Redundant???
Let me shed some light. When we talk about distributed systems efficient Serialization/Deserialization plays a vital role. It appears in two quite distinct areas of distributed data processing :
To be specific to Hadoop, IPC between nodes is implemented using RPCs. The RPC protocol uses serialization to render the message into a binary stream to be sent to the remote node, which then deserializes the binary stream into the original message. So, it is very important to have a solid Serialization/Deserialization framework in order to store and process huge amounts of data efficiently. In general, it is desirable that an RPC serialization format is:
-
Compact
-
Fast
-
Extensible
-
Interoperable
Hadoop uses its own types because developers wanted the storage format to be compact (to make efficient use of storage space), fast (so the overhead in reading or writing terabytes of data is minimal), extensible (so we can transparently read data written in an older format), and interoperable (so we can read or write persistent data using different languages).
Few points to remember before thinking that having dedicated MapReduce types is redundant :
- Hadoop’s Writable-based serialization framework provides a more efficient and customized serialization and representation of the data for MapReduce programs than using the general-purpose Java’s native serialization framework.

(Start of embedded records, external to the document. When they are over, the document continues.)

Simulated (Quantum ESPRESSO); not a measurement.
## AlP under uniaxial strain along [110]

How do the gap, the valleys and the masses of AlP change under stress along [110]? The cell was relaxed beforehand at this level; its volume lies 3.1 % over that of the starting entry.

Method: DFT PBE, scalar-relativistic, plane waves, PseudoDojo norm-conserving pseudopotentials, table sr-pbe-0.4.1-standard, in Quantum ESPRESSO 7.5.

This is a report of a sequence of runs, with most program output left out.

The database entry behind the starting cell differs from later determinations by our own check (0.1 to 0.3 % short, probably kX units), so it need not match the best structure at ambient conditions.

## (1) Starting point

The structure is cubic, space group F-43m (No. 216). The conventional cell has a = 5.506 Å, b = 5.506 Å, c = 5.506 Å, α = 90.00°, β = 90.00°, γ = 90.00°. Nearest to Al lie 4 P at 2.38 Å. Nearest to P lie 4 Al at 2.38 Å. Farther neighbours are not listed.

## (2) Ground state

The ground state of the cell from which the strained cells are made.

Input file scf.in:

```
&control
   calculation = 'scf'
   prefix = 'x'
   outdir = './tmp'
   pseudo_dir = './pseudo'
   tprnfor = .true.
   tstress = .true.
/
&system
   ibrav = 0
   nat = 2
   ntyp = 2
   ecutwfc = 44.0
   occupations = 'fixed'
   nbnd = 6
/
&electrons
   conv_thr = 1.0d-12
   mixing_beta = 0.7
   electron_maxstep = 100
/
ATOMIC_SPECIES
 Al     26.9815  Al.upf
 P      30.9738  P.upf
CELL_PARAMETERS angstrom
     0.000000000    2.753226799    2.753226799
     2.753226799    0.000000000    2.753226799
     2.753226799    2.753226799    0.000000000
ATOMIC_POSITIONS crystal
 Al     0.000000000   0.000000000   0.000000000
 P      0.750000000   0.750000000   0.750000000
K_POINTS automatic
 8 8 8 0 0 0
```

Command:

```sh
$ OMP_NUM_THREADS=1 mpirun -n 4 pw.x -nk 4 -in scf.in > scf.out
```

- As opposed to Java’s serialization, Hadoop’s Writable framework does not write the type name with each object expecting all the clients of the serialized data to be aware of the types used in the serialized data. Omitting the type names makes the serialization process faster and results in compact, random accessible serialized data formats that can be easily interpreted by non-Java clients.
- Hadoop’s Writable-based serialization also has the ability to reduce the object-creation overhead by reusing the Writable objects, which is not possible with the Java’s native serialization framework.
HTH